HL Deb 20 March 1860 vol 157 cc930-1

said, it had been his intention to give notice today of certain Resolutions which he intended to move that day week relative to Savoy and Nice. Some doubt had existed as to a fact which was now well established, that certain important communications respecting the probable annexation of Savoy and Nice to France had taken place during the last autumn between the Government of the Emperor of the French and the noble Lord the Secretary of State for Foreign Affairs. It would be in the recollection of their Lordships that on one of the very first discussions on this subject he made an inquiry touching this very matter. To that question he received an evasive answer; but the papers now presented placed the matter beyond all dispute. If now he meant merely to place his Resolutions on the notice-paper, without fixing a specific day for moving them, it was in consequence of the earnest appeal which he understood had been made by the noble Lord at the head of the Foreign Office in "another place," who spoke of the danger to the public service which would arise from introducing general or incidental discussions on the subject while negotiations were pending. Under the circumstances he thought he would be able, in moving his Resolutions, which he intended sooner or later to recommend their Lordships to adopt, to be able to steer entirely clear of any special matters and lay down certain general rules which, in his opinion, ought to guide them in matters of diplomatic negotiation; but he would not press the subject forward whilst there was a chance of its being imputed to him that he had thereby done mischief. He wished merely to lay down certain rules and principles respecting private and official communications, which he felt sure their Lordships would be of opinion were incontrovertible; and he thought a good effect would be produced thereby, not only in this country, but throughout the continent of Europe. His object was that diplomatic services should be conducted here as they were conducted elsewhere. The noble Marquess then gave notice of the Resolutions to which he had referred.

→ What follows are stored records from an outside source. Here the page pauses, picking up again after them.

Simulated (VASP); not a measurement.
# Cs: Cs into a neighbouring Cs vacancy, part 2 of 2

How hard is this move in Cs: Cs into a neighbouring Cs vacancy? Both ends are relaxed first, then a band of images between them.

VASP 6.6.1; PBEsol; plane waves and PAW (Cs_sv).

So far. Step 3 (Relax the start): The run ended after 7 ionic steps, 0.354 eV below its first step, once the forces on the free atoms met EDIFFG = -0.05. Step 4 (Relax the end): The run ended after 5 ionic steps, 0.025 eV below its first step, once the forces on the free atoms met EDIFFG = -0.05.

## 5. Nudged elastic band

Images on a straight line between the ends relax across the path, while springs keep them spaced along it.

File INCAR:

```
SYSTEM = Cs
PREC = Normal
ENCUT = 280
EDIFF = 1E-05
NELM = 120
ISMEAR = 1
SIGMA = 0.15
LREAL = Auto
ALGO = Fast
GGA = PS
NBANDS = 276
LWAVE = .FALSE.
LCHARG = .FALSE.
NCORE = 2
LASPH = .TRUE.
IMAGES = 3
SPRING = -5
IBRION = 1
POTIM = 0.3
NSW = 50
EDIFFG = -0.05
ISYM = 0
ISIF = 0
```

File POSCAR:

rose briefly to say one word in respect to an absent friend. His noble Friend made use of an expression which he was sure, upon reconsideration, he would see was not fair to the noble Lord (Earl Granville) even though he were present, but still less so in his absence. The noble Marquess said his noble Friend had given an evasive answer. He (the Duke of Newcastle) must say he considered such a charge to amount to a personal imputation. He did not consider that any Member of their Lordships' House could give an evasive answer, consistently with personal honour. The member of the Government referred to, could only be his noble Friend the Lord President of the Council, who was now absent in consequence of a domestic calamity; but whatever the noble Marquess thought of the answer which had been given, it was certainly not an answer which evaded the question. His noble Friend had given the most direct answer in his power, consistently with his duty as a Minister of the Crown, and had no desire to evade the question in any, way.


explained that nothing but a sense of public duty had led him to make the remarks he had troubled their Lordships with; but he had no hesitation in stating that he did not intend any personal imputation on the noble Earl the President of the Council.

House adjourned at a quarter-before Six o'clock, till To-morrow, Half past Ten o'clock.